On the 11th hour of the 11th day of the 11th month, the Great War also known as World War 1 finished in 1918. Being the first real mechanical war and with trench warfare being so brutal and unforgiving there was many casualties, with 900,000 souls lost. With this came certain problems with regards to what to do with the bodies of the dead. By August 1915 55,000 men had died on battlefields on the western front.
With the army’s main concern on winning the war, dealing with the casualties on the battlefield came to the responsibility of a man within the Red Cross. Officer Fabian Ware was, at 45 years of age, too old to sign up to the army so joined the Red Cross and with the assistance of Lord Milner he obtained the command of a mobile ambulance unit. Soon to realise the lack of resources on how to record where the graves of those killed was, he set about founding an organisation to do this. In 1915 both he and his organisation was transferred to the British Army. Eventually on 21st May 1917 the Imperial War Graves Commission was created by a Royal Charter with the Prince of Wales as it’s Chairman and Fabian Ware as the Vice Chairman.
With soldiers from all ranks being killed Fabian Ware believed that men should be buried in War Cemeteries near to the battlefields where they fought and died, in graves side by side with no difference from each other in terms of Rank, Race or Religion. With the American government willing to pay for the repatriation for any family who wanted their loved ones who served in the military to be brought home and with the French government bringing home every soldier to be either returned to the family or to be buried in a grave on French soil the British government came under increased pressure from Mothers, Wife’s and families of loved ones to bring home our British Soldiers.
Wealthy families that had connections because of their position in society, was at the beginning of the war locating the bodies of their loved ones and repatriating them. This soon created ill feeling towards the government, as one mother put it “this country took my son to war so this country should bring him home”. It was of situations of this nature that the idea of Fabian Ware’s War Cemeteries got overall approval from the government and the people in general.
Many junior officers were drafted from public schools like Eton and Harrow, as officers they were expected to lead from the front, and as the result of this the rank of officer seen more casualties than any other rank in the British army which also led to devastating numbers of schools losing pupils that were eligible to be drafted, with Eton losing 1/5 of its pupils that fought in the war.

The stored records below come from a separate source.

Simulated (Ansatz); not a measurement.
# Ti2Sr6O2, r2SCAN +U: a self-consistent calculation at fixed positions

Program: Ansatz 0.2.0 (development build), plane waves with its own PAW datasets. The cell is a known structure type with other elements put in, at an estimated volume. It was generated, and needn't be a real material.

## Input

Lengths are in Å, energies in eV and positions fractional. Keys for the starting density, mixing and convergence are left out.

Within the walls of one of the most famous churches in the world, Westminster Abbey, lies in the middle of the nave near the main entrance, the tomb of the unknown warrior. The tomb consists of a slab of Belgium marble in the floor, beneath of which is buried a soldier who is unknown, only to god. This soldier was chosen randomly from four bodies which were dug up from battlefields on the western front and buried here on 11th November 1920. His coffin made from an Oak Tree from the grounds of Hampton Court and rests in soil from the battlefields of France with the Brass inscription in the Marble from melted down ammunition shells. On the day of the state funeral of this soldier there was 100 Victoria Cross veterans as guard of honour with mostly women in the congregation as these were the most affected by the loss of the men.